Thursday, May 06, 2010

"Metropolis" and the moral life of babies.


Dealing with the topics in the title in reverse order, I'd like to call your attention to a couple of interesting items in the New York Times. First, there is an early preview of an article in this weekend's New York Times Magazine summarizing some current research on the moral development of infants and toddlers. Here's the lead paragraph:
Not long ago, a team of researchers watched a 1-year-old boy take justice into his own hands. The boy had just seen a puppet show in which one puppet played with a ball while interacting with other puppets. The center puppet would slide the ball to the puppet on the right, who would pass it back. And the center puppet would slide the ball to the puppet on the left . . . who would run away with it. Then the two puppets on the ends were brought down from the stage and set before the toddler. Each was placed next to a pile of treats. At this point, the toddler was asked to take a treat away from one puppet. Like most children in this situation, the boy took it from the pile of the "naughty" one. But this punishment wasn't enough - he then leaned over and smacked the puppet on the head.
As author Paul Bloom observes, many developmental psychologists and others have long embraced the view that "we begin life as amoral animals" and need to be nurtured and socialized into morality. Bloom suggests that this received opinion may be in need of revision:
A growing body of evidence . . . suggests that humans do have a rudimentary moral sense from the very start of life. With the help of well-designed experiments, you can see glimmers of moral thought, moral judgment and moral feeling even in the first year of life. Some sense of good and evil seems to be bred in the bone. Which is not to say that parents are wrong to concern themselves with moral development or that their interactions with their children are a waste of time. Socialization is critically important. But this is not because babies and young children lack a sense of right and wrong; it's because the sense of right and wrong that they naturally possess diverges in important ways from what we adults would want it to be.

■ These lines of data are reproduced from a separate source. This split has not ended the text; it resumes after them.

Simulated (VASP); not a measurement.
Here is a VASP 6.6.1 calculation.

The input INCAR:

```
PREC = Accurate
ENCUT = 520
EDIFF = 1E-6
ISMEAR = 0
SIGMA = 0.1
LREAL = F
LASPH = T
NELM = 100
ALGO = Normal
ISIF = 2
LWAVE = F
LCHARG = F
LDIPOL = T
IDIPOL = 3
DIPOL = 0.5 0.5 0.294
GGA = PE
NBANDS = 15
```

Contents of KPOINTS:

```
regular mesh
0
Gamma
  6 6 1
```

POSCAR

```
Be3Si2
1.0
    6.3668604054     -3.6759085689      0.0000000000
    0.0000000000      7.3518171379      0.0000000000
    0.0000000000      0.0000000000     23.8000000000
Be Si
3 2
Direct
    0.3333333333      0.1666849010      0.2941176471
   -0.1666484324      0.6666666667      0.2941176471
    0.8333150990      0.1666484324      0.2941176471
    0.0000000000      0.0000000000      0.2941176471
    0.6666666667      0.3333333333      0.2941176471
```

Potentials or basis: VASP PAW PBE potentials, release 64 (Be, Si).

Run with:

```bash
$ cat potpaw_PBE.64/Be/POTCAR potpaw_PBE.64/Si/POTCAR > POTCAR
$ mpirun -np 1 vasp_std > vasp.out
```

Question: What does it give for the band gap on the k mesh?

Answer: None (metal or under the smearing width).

To read the rest of Bloom's article, click here. For enlightenment of a very different sort, check out this article in yesterday's NYT on the recovery of an apparently complete print of Fritz Lang's 1927 film Metropolis. Originally released at a length of two and a half hours, Metropolis was withdrawn shortly after its Berlin premiere and later re-released in a much shorter version. Much of the footage cut from the original theatrical release was thought to have been lost forever until a print of the complete film was discovered two years ago - in Buenos Aires, of all places. The story of that print and its journey to restoration and re-release is quite fascinating, albeit in a very different way from Bloom's article on the moral life of babies. I commend both articles to your attention, especially if you're looking for a brief distraction at this busy point in the academic year. AMDG.